In other words, what you are calling $G(k)^+$ has a definition (due to Tits) that makes sense over any field: it is the (visibly normal!) subgroup of $G(k)$ generated by $U(k)$'s as $U$ varies through the unipotent radicals of the minimal parabolic $k$-subgroups of $G$. This is alluded to in Jim Humphreys' answer. So now it makes sense to ask about the commutativity of $G(k)/G(k)^+$ for any field $k$.
Since $G/G'$ is a torus, obviously $G(k)^+ = G'(k)^+$. Since $\widetilde{G}' \rightarrow G'$ is a central quotient map between connected semisimple groups, it restricts to isomorphisms between unipotent radicals of minimal parabolic $k$-subgroups (by the Borel--Tits relative structure theory), so $\widetilde{G}'(k)^+ \rightarrow G'(k)^+$ is surjective. Thus, $$G(k)/G(k)^+ = {\rm{coker}}(\widetilde{G}'(k)^+ \rightarrow G(k)).$$ In other words, does the commutator subgroup of $G(k)$ lie in the image of $\widetilde{G}'(k)^+$?
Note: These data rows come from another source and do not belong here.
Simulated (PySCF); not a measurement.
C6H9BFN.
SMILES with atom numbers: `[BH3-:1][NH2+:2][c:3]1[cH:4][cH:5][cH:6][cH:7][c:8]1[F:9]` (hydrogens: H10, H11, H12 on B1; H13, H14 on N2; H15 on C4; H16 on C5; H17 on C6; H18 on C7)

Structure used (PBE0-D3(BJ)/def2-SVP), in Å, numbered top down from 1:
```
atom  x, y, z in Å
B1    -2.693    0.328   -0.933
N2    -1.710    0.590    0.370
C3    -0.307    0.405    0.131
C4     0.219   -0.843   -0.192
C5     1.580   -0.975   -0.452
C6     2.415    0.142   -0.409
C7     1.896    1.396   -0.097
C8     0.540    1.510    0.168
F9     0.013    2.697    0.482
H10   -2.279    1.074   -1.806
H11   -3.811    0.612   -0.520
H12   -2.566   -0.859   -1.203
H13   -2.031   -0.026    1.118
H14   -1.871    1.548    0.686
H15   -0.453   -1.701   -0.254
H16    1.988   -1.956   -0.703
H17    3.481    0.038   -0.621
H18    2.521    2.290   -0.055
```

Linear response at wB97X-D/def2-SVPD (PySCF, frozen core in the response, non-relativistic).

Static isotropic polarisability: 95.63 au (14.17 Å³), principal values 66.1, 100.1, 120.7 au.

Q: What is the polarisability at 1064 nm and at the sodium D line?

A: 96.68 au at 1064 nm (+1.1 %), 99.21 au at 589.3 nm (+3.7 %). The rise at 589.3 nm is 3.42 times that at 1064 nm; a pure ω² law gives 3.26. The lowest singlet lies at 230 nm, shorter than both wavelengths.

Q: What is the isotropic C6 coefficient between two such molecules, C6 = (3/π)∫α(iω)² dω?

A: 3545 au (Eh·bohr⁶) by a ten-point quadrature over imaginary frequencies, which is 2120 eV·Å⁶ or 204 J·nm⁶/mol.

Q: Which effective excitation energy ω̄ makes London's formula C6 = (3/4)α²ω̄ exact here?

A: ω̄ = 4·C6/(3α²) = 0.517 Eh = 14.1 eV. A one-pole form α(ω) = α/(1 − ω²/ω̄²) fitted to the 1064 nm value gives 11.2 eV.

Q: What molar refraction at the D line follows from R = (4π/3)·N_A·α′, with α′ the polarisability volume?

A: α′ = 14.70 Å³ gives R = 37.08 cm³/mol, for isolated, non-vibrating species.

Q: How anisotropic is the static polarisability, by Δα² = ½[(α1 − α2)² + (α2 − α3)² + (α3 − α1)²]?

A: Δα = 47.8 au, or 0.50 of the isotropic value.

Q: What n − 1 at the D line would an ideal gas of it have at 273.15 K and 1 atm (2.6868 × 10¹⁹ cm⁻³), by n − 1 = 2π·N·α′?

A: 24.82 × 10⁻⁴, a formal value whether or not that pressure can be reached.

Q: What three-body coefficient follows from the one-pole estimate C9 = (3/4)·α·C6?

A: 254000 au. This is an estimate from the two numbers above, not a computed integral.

Now comes a step that uses algebraic geometry quotients in an essential manner: I claim that the commutator morphism of varieties $c:G \times G \rightarrow G$ factors through the natural $k$-homomorphism $f:\widetilde{G}' \rightarrow G$. The crux of the matter is that $f$ induces an isomorphism between maximal central quotients; i.e., it maps $\widetilde{G}'/Z_{\widetilde{G}'}$ isomorphically onto $G/Z_G$. Consequently, for any $g_1, g_2 \in G(A)$ for a $k$-algebra $A$, fppf-locally on Spec($A$) the images $\overline{g}_i \in (G/Z_G)(A)$ lift to points $\widetilde{g}_i$ of $\widetilde{G}'$ (valued in an fppf $A$-algebra $A'$), with the lift ambiguous up to translation by $Z_{\widetilde{G}'}$. Such central translations wipe out when forming the commutator $(\widetilde{g}_1, \widetilde{g}_2) \in \widetilde{G}'$, so by descent theory we have defined a $k$-scheme morphism $G \times G \rightarrow \widetilde{G}'$ that does the job. This proves the claim. (Of course, this claim is known by more classical means, but I think that the viewpoint of fppf group sheaves provides the only proof which proceeds "as if" these were ordinary groups without getting hung up on special contortions due to inseparable isogenies.)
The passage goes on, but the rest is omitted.